It did try in recent years to put on a more moderate face.  Some thought that as Bashar Assad had been trained as an opthamologist and had not originally been seen as the successor to his father (his far more ruthless and "Uday Hussein" like brother Basil had been, before he died in a car crash), he would be more moderate, and there had been signs of a loosening of the totalitarian state his father Hafez had instituted, but it would be more like moving from Stalin to Khrushchev.   It didn't stop Vogue writing a gushing piece about Bashar's wife late last year (which it wisely has removed from its website). 

However, the truth is out.  Bashar wants to retain absolute authority and power, like his father.  He has the support of the armed forces, and the brutal Ba'athist socialist legacy of the ruling party continues.

President Obama has rightly condemned what has been going on, as have other Western leaders.  The regime's response has been to sponsor attacks against the US and French embassies.   Meanwhile you'll notice two major differences between the foreign reaction to Syria and the reactions to Libya, Serbia and other examples of what is typically referred to as "humanitarian intervention".

Firstly, the Western world is financially and politically exhausted as regards "saving the world" from the brutality of dictatorships.  Barack Obama has no appetite or inclination to do anything to intervene in Syria, not least because of the cost, but also because he firmly believes that it is for the UN Security Council to authorise any such action.  Is he pushing for this?  Well no, because he knows it wont be politically popular, he knows he'd struggle to pay for it and as he didn't support the overthrow of Saddam Hussein (and was subdued on Libya) he doesn't believe the US should project itself militarily, in order to save the lives of others.  Meanwhile, as the UK and France effectively lead the continued presence over Libya, they are not so inclined to go into Syria either, because of money.  Germany opposed intervention in Libya at all.   Of course neither Russia nor China are in any way inclined to support intervention against a government that turns on its own people, given that both are quite adept murderers of their own domestic populations.

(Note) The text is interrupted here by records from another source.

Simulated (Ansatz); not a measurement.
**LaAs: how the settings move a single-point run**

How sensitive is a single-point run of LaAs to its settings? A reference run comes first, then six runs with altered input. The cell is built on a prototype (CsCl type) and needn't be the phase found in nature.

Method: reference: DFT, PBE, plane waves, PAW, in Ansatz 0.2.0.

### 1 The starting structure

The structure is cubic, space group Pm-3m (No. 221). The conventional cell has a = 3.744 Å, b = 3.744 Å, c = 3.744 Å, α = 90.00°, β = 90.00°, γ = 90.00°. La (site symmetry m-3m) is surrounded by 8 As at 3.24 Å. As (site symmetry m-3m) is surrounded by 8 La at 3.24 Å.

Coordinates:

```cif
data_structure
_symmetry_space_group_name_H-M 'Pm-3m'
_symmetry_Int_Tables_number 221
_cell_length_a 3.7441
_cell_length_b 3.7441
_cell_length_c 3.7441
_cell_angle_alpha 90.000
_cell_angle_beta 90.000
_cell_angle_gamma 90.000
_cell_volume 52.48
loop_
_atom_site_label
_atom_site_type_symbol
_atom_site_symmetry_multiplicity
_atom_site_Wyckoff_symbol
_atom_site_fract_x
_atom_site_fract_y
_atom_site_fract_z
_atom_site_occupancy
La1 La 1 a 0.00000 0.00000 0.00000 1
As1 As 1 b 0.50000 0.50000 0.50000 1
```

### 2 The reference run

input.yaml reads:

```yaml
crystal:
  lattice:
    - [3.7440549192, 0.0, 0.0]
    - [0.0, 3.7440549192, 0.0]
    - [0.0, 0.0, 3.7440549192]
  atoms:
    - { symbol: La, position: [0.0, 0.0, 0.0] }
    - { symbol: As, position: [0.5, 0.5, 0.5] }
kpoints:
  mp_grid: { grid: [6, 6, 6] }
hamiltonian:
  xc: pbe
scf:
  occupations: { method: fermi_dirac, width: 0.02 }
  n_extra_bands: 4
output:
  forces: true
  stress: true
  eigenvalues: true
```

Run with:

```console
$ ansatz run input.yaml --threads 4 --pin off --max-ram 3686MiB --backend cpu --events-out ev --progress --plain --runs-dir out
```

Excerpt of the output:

So the post-Cold War age of humanitarian intervention, which has had mixed results including the former Yugoslavia, Somalia, Liberia and Libya (I count Afghanistan as being action against those that harboured an aggressor and Iraq as action against a proven threat to international peace and security), is now over.

You'll have to get used to watching TV coverage or hearing/reading reports of governments massacring their own people.  For the US and European powers are no longer willing to save them.  That is, in part, because they have nearly bankrupted their own economies through many years of overspending on bribing voters and interest groups with future taxpayers' money. It is also because the cost in lives and money of such interventions (and the organised forces against them from the left) have made it politically more difficult to support.   The UK was embarrassed about its previous sycophancy for the proven mass murderer Muammar Gaddafi, so could not stand by as he used helicopters to take out civilian protestors.  However, Syria has never been a friend of the West, so the guilt isn't there.

All of this should please the so-called peace movement and human rights advocates from the left who opposed the Allied invasion of Iraq and overthrow of that Ba'athist dictatorship, as well as the smaller group who thought the Taliban should have been left alone in Afghanistan, to keep harbouring Al Qaeda and enforce a dark ages Islamist year zero ultra-patriarchy.   The same people have been relatively quiet over Libya, except the usual tiresome claim that its only about oil.  

You see, the so-called peace movement have long held up Afghanistan, Iraq and even Libya as of late as being "the fault of the West".  This is a line whereby all NATO members and Western allies of military intervention in all these cases, must carry the blame for the actions of previous western governments in the Cold War.  Never ever is the finger pointed at Russia or the governments of the former Warsaw Pact countries and the like.

Afghanistan was the fault of the West supporting the Mujahideen against the brutal Soviet backed Najibullah regime.  The Soviet invasion of Afghanistan was, after all, supported by Keith Locke of all people.   It takes a peculiar contortion of one's belief in human rights, womens' rights and freedom of speech to oppose the overthrow of the Taliban, but that is what the far left did (it would have been ok had the Afghan people done it on their own efforts though - like how it would have been good if the Jews had overthrown the Nazis in Germany).  Support for the Islamists in Afghanistan was a mistake, but it doesn't mean one cannot rectify it when they not only have proven to be brutally sadistic, but harbouring those who attack you.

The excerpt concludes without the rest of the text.